Today, I got lunch at an established oriental food joint here in NYC (Teriyaki Boy for anyone interested). Because of racial profiling, 99% of the time I am given what every other blond-haired blue-eyed guy usually gets: a fork. Today, however, I was given chopsticks…nothing but chopsticks.
I come from the midwest. You know, Wisconsin. There aren’t many chopsticks in the state of Wisconsin. Don’t need ‘em to eat cheese, y’know. Sticks are for roasting marshmallows. And building fires, houses and barns. Or to steady yourself while walking through the woods. Also, the pointy end is a good thing to poke in your brother’s eye, like ma always said. Whatever. Point is, I’ve never bothered to learn how to use them to eat with.
So anyway, instead of running to the kitchen to find some proper utensils, to defy my germanic roots I decided to use these strange sticks to somehow funnel salmon teriyaki and rice into my mouth. It wasn’t pretty, and more rice ended up on my desk and lap than in my mouth, but I did eventually finish. It didn’t take all that much longer than normal, either. Still, they don’t really make all that much sense to me (kinda like the scales that were left on one side of the fish, or when they leave the legs and shell on shrimp–bleh) but I suppose they do work…inefficiently! Perhaps an adept at chopsticks can improve on the efficiency, but I can’t imagine them ever holding a candle to the fork which pierces and holds food securely.

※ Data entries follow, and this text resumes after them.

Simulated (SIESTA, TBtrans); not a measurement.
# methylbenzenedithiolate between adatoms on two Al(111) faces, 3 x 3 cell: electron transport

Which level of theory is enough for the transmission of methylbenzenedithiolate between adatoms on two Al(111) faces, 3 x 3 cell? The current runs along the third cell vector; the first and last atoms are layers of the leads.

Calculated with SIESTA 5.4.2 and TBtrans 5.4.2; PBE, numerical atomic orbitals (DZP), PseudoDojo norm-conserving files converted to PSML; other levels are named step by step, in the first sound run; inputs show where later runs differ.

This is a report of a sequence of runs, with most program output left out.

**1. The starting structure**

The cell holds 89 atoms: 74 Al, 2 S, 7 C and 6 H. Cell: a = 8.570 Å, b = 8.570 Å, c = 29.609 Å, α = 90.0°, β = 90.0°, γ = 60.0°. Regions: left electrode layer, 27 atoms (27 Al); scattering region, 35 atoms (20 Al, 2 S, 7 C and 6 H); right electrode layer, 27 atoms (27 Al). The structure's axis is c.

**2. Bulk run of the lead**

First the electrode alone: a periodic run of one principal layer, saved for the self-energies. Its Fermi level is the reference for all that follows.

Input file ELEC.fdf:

Before we start on that old line about chopsticks improving authenticity of the food if you’re eating Chinese, Japanese, Thai or whatever…that’s just silly talk. In essence, that is the equivalent of saying using a straw improves the authenticity of drinking milk.
Well, it could have been a horrible disaster of a lunch, but turned out okay. Plus I accomplished something I may have never done on my own. And yes, there is a moral, but you have to figure that out on your own.